785 Arts Acknowledges that we are located on the homelands of the Osage, Kaw, Delaware, Shawnee, Potawatomi and Wyandotte peoples, and pay our respects to the elders past, present as well as future generations of all Indigenous people who have, do and will live on this land. As Tsa-la-gi/Giduwa, we pledge to mindfully care for and preserve the importance of this space to my family, the tribes, our ancestors and all of our children’s children when living here and will do so responsibly.
785 Arts opened in Topeka, Kansas in January, 2020 bringing authentic Cherokee arts to Amused Gallery located in Topeka's NOTO Arts & Entertainment district, including doublewall basketry, cornhusk dolls, red clay jewelry and contemporary arts. We also offer classes for children, adults, groups, homeschool groups, schools and creative aging. Classes include basketry, cornhusk dolls, Cherokee language, kids cultural camp experiences, and customized programs.
In January, 2022, 785 Arts reopened in Topeka's historic Columbian Building with the addition of an authentic Native American art gallery. The gallery features contemporary art from artists who are tribal citizens or certified by Federally-recognized tribal governments, following all requirements of the Indian Arts and Crafts Act. You can be assured that all items claimed as Native American are genuine Native American made.
We are also proud to feature art from non-Native emerging Northeast Kansas artists.
Lisa LaRue-Baker, artist and teaching artist
Lisa LaRue Baker (Cherokee Nation) is a traditional double-wall basket
maker, taught by elders Anna Sixkiller and Thelma Vann Forrest. As a staff member of Cherokee Nation’s Cultural Resource Center and later Director of Language, History and Culture for the United
Keetoowah Band of Cherokee Indians in Oklahoma, she has taught thousands
of children over a 20+ year timespan in cultural arts including baskets, cornhusk
dolls, traditional clothing, jewelry, as well as guidance in the Cherokee language and
culture. She was the Director of the Keetoowah tribal museum, and an exhibit designer for the Cherokee Heritage Center. She has her work in both museums, as well as the collection of the Five Civilized Tribes
Museum and numerous Federal government and individual collections. Her other media forms include mobiography and digital manipulation, Cherokee twining and other textile arts.

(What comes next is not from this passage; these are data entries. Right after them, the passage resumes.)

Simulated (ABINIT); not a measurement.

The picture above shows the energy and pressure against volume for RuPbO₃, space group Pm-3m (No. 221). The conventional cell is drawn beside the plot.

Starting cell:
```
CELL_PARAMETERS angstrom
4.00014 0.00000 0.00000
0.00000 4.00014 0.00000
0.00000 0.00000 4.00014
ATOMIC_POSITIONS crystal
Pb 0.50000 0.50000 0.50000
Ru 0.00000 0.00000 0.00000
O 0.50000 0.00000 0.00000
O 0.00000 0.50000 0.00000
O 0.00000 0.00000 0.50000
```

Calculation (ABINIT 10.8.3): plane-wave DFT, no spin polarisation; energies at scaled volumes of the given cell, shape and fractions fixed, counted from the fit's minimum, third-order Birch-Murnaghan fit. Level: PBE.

She was raised in Topeka, Kansas by her maternal grandparents,
and spent most of her adult life living and working in Cherokee Nation in Northeast Oklahoma. She is currently gallerist and teaching artist at 785 Arts studio and gallery in downtown Topeka (2022 People’s Choice recipient), and a board member of ArtsConnect, a local organization that advocates for and represents artists in Shawnee County, Kansas. She is also Lead Curator of the Mayor’s Art Initiative, and Creative Aging Teacher at LULAC Senior Center and a facilitator for MidAmerica Arts Alliance.
Education has always been important to me, but creativity is my passion.
I find that creativity is often the best way to educate others. Whether it be through my music, writing, photography, bohemian art, or traditional Cherokee arts, I find a way for each piece to not only speak to someone’s soul, but leave a lasting memory of history – or hope for the future. As a Native American artist, I not only create traditional art of my tribe, but contemporary arts in many genres. Touching all cultures, experiences and goals is not only the life of the contemporary Native, but helps reach many people. Indigenous art does not always have to have an “Indian” theme, but rather, is from either our perspective or embodies traditional teachings. Art IS our culture. Everything we do is surrounded by and based on art. Being an artist is an important part of being a culture-bearer.
I am a Native Artist crossing the boundaries into the non-Native art world.